The 2025-2026 proposed budget adjustments for the Seattle Office of Arts & Culture (ARTS) are available for public viewing.
The Seattle Arts Commission, a group of citizen volunteers appointed by the Mayor and City Council to support and advocate for the ARTS office, issued a response to these budget proposals, including gratitude for maintaining funding for artists and arts organizations and a recommendation that the original language in the Admission Tax Ordinance remain intact.
Oct. 15, 2024
Re: Written comments required by Seattle Municipal Code 3.14.830G, as amended by Ordinance No. 123460 (2010)
Dear Councilmembers,
Thank you for your ongoing support of our city’s creative community. We know that the strength of a city’s reputation, quality of life, and economic opportunity are driven by investment in the arts. We write today to share our recommendations, in response to the Mayor’s budget proposal.
We are grateful that the Mayor understands the value and has maintained funding for the arts sector for grant programs stewarded by the Office of Arts and Culture (ARTS). We appreciate and thank the Mayor’s Office for recognizing the importance of supporting artists and arts organizations.

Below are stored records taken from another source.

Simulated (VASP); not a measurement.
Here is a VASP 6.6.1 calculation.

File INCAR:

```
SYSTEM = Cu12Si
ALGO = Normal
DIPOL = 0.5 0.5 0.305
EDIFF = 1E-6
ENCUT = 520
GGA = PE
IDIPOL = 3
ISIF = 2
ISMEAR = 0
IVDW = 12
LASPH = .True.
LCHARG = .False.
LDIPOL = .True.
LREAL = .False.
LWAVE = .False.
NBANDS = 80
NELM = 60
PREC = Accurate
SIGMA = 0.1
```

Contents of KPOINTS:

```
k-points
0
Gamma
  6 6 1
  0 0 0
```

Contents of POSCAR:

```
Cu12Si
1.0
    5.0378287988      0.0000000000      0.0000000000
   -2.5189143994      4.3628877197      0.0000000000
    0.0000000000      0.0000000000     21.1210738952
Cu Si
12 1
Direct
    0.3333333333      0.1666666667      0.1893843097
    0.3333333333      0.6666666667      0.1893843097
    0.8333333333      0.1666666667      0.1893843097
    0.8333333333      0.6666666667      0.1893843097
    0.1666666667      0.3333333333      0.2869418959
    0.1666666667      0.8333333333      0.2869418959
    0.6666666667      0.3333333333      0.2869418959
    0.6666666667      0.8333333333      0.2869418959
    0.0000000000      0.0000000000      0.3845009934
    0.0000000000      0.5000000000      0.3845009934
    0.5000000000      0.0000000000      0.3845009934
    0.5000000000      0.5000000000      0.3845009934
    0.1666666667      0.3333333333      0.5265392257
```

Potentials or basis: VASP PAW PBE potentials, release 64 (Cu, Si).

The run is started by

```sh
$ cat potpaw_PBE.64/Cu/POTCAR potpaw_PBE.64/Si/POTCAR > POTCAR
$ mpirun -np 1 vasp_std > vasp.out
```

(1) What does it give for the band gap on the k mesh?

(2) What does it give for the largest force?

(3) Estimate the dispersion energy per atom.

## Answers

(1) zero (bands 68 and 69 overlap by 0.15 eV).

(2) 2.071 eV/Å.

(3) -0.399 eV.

However, we would like to direct your attention to a deeply concerning proposed amendment to the long-standing ordinance (#120183), regarding the city’s Admissions Tax.
Changing this ordinance is at odds with the best interest of Seattle’s arts sector for two primary reasons. First, it effectively removes the agency and independence of the ARTS office to drive our city’s arts programming, funding and policy; and second, by removing clarity and process for the distribution of Admissions Tax revenue— and providing no guarantee for where or how it is to be allocated— it opens the door for chaos and confusion in future budget cycles. The ramifications of such a change could create significant unintended consequences, including limiting Council oversight of how these funds are distributed. We strongly recommend to Council that the original Ordinance language is kept intact.
It is in the city’s best interest for the ARTS Office to remain stewards of Admissions Tax revenue because:
- Artist employment opportunities and awards distributed from the ARTS Office include oversight and accountability through community-based panels, expertly-developed grant processes, and guidance from the Seattle Arts Commission. As the primary agency tasked with providing direct grant funds to artists, cultural producers, and arts organizations in the city, these processes ensure city leadership and the public have detailed visibility into the distribution of these funds.
- ARTS has the sectoral expertise. ARTS is staffed by reputable experts in the field; professionals with decades of experience in developing arts programs, creating accessible grants, and driving equitable arts policy. They are, by design, the office that is best equipped to lead this work and support a strong sector. Other city agencies often rely on the ARTS office to help them navigate their own arts related projects or acquisitions. The ARTS office is the one agency exclusively focused on ensuring a healthy arts ecosystem, and can support other agencies’ arts-related work. Changing the ordinance could create redundancies for arts spending. Arts curation in other city departments could also undermine a strong and unified sector in our city.
- The ARTS office has honed and maintains robust and equitable processes for the allocation of its funding. Their dedication to equitable practice means that their funding provides significant support to small and mid-sized BIPOC-led organizations and community-based cultural organizations, alongside our major and larger arts institutions. Other departments and entities are not similarly equipped to administer processes that would assure a wide spectrum of community members receive arts opportunities in a transparent manner.
Additionally, changing the long-standing Admissions Tax ordinance would create long-term harm to the creative sector as a whole in order to solve a temporary budget issue. This decision would have significant far-reaching implications, miring future administrations, councils, city departments in a chaotic process, pitting city agencies against each other, and diminishing the arts sector at a critical time.
We recognize and appreciate the need for a balanced budget. We are confident that the best partner for doing so is the ARTS Office, who could effectively support the distribution of arts funding to programs in other departments as allocated in this budget cycle. We encourage Council to reject changes to the Ordinance, and adopt a proviso that allows ARTS to allocate admission tax revenue to support their fellow city departments and help balance this year’s budget. The city’s current budget goals can be accomplished without making a change that would set ARTS up for years of uncertainty. This tactic will also help to strengthen collaboration between initiatives and support interdepartmental communication.
The creative sector is often called upon to uplift our communities, spark tourism and help create business revenue for our city. It is critical that the arts sector stays strong when we need it most. Maintaining this long-standing ordinance will help Seattle build a flourishing city that stands out with its unique creative vigor. In 2026, when all eyes will be upon Seattle, we want to be able to stand with you as leaders saying we did not fall behind, that we are a leading arts city.
We respectfully ask: please do not change this long-standing, effective ordinance.